I thank the committee for providing us the opportunity of presenting our report. Dr. Manning has outlined the remit of the commission and I will explain the reasons we have been concerned and the nature of the legal advice we have given to the Government on this most important of human rights issues.
Before doing so, however, it is important that we put this issue in context by stating plainly what the term "extraordinary rendition" actually means. It is an American term used to describe what is essentially the forcible kidnapping of an individual by the agents of a state and the transfer of that person to a secret prison in another state where he or she can be tortured or subjected to inhuman or degrading treatment or punishment without recourse to the courts, lawyers or any of the mechanisms set up to protect the human rights of an individual. It is a practice designed to circumvent and set at naught the human rights principles and practices that have developed over decades to protect the rights of those under investigation or in detention. Detainees subjected to extraordinary rendition have described having their clothes cut off, being subjected to an extensive and invasive body search, being forced to wear a nappy, being hooded, shackled, drugged and strapped to a mattress or floor in an uncomfortable position, with no knowledge of their fate or destination. This treatment alone, which continues throughout the transit, clearly falls within the definition of inhuman and degrading treatment. It does not include the torture or ill-treatment which inevitably faces the detainee in the third country. The prohibition on torture and ill-treatment generally is, of course, an absolute obligation on states and does not permit of any derogation.
The commission's advice to Government on this issue dates back to 21 December 2005 when we sent our initial letter to Government outlining our legal concerns that the State may be in breach of its human rights obligations by failing to investigate claims that Shannon Airport might be used by CIA aeroplanes involved in the practice of extraordinary rendition. As the Chairman indicated earlier, such claims had been raised in the Irish media and in other quarters for some time. Amnesty International had reported on the 5 December 2005 that six aeroplanes used by the CIA for extraordinary renditions had made 800 flights in and out of European airspace, which included 50 landings at Shannon. The issue had at that stage also been raised in the Oireachtas, where parliamentary questions had been put to then Minister for Foreign Affairs, Deputy Dermot Ahern, about the matter. The commission was also aware of international investigations taking place at a broader level regarding extraordinary rendition by the CIA of detainees to secret detention facilities in Europe and beyond. This included in particular the investigations being conducted at that time by a committee of the Parliamentary Assembly of the Council of Europe led by Senator Dick Marty and the inquiry being conducted by the Secretary General of the Council of Europe, Mr. Terry Davis, pursuant to Article 52 of the European Convention on Human Rights, ECHR.

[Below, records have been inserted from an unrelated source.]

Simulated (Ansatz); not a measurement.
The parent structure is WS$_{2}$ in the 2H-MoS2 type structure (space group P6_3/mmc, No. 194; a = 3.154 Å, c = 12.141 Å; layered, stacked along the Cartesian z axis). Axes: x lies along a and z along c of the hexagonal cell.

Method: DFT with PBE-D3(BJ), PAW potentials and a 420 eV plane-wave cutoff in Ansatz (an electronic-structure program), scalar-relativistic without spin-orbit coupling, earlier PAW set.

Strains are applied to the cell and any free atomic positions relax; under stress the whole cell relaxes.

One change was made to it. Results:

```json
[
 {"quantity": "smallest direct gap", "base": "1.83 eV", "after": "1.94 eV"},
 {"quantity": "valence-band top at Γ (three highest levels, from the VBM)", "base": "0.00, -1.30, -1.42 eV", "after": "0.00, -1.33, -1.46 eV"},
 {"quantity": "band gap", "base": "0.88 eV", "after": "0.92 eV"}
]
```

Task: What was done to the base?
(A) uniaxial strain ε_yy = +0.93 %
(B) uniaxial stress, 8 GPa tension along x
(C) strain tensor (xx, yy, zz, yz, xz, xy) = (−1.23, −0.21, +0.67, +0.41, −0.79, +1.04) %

The primary focus of the commission at that stage was on the preventive aspect of the guarantee against torture or inhuman or degrading treatment or punishment enshrined in the United Nations Convention against Torture and also implicit in Article 3 of the ECHR and Article 7 of the International Covenant on Civil and Political Rights. The State is party to all of these conventions. Based in particular on the case law of the European Court of Human Rights, the commission took the view that the State should conduct an official investigation where an arguable claim is raised that a breach of Article 3 of the ECHR is being committed by third parties, which includes agents of a foreign state, within the jurisdiction of the State. The principle of non- refoulement embedded in Article 3 of the ECHR inevitably requires that such an investigation also take place where the State’s territory is being used to facilitate the transportation of any person to a place where there is a risk of ill-treatment in violation of Article 3.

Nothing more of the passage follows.